Home > 5. Wearable Device

5. Wearable Device

5.1 Sensing-range-tunable pressure sensors realized by self-patterned-spacer design and vertical CNT arrays embedded in PDMS

In the sensors, the two CNT-array layers embedded in PDMS are separated by the proposed self-patterned spacer. With this structure, the realized sensors with large initial resistance designed show tunable response thresholds from 300 Pa to 6.5 kPa while maintaining high sensitivity, which are realized by controlling the spacer thickness and the CNT length. Besides, the vertical CNT arrays have a large specific surface area, which can dramatically change the resistance of the pressure sensors and lead to high sensitivity with nearly 50 kPa-1. Benefiting from the designs of the self-patterned spacer and the advantageous combination of CNTs and PDMS, the pressure sensors also exhibit a rapid response/relaxation time of 24/32 ms, and good long-term stability with durability test over 10 000 loading/unloading cycles. On the other hand, the realized pressure sensors with small initial resistance designed show a typical piezoresistive characteristic. For applications, the pressure sensors with large initial resistance designed are suitable for the anti-noise applications with pressure thresholds to filter unnecessary noise and save power consumption, while the pressure sensors with small initial resistance designed show the capability of detecting mechanical forces and monitoring human physiological signals. Moreover, the self-patterned design and fabrication method of the spacers also show potentials to be applied in the existing works to further enhance or adjust the performance of those pressure sensors, showing great flexibility. This design demonstrates great potentials to be applied in future advanced flexible wearable systems such as health monitoring, human–machine interaction and the Internet of Things.

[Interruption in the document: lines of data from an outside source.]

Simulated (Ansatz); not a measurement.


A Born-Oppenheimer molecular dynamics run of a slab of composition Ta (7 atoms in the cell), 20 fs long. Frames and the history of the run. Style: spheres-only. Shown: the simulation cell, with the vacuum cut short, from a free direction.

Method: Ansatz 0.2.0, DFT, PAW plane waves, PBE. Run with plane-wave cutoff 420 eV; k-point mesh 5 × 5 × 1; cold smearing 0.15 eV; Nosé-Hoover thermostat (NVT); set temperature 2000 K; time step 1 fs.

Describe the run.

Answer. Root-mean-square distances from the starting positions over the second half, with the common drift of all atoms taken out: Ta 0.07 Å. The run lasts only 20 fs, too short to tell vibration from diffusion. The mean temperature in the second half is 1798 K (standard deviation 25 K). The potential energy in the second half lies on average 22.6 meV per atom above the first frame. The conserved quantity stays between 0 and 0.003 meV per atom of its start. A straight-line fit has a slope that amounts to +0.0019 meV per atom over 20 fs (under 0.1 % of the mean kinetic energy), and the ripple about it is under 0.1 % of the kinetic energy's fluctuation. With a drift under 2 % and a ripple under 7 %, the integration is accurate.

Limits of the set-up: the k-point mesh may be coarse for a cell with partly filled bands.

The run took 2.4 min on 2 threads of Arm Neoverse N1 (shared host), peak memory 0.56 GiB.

5.2 Vertical CNT-Ecoflex Nanofins for Highly Linear Broad-Range-Detection Wearable Strain Sensors

A highly linear and broad-range-detection strain sensor by designing a fin-like microstructure, which combines the advantages of vertical carbon nanotubes (CNTs) and Ecoflex. In the proposed structure, most of the vertically grown CNTs are wrapped by polymer to form the CNT–Ecoflex Nanofin (CEN) matrix, while some of the vertical CNTs at the edge of the CEN protrude, like spines on the fin. These exposed CNT spines can effectively improve the sensitivity, especially to small strain. In the CEN structure, the Ecoflex resists the shifting and breaking of CNTs under cyclic strains, which ensures the stretchability and reliability. The unique CEN structure enables the sensor to obtain excellent linearity under the strain range of 0 to 250% and high sensitivities (from 3 to 18) within a wide sensing range (from 0.1% to 500%). Most importantly, the specification of the strain sensors can be tuned by controlling the lengths and densities of CNTs. These virtues endow the sensor with great application prospects in wearable electronics and health monitoring.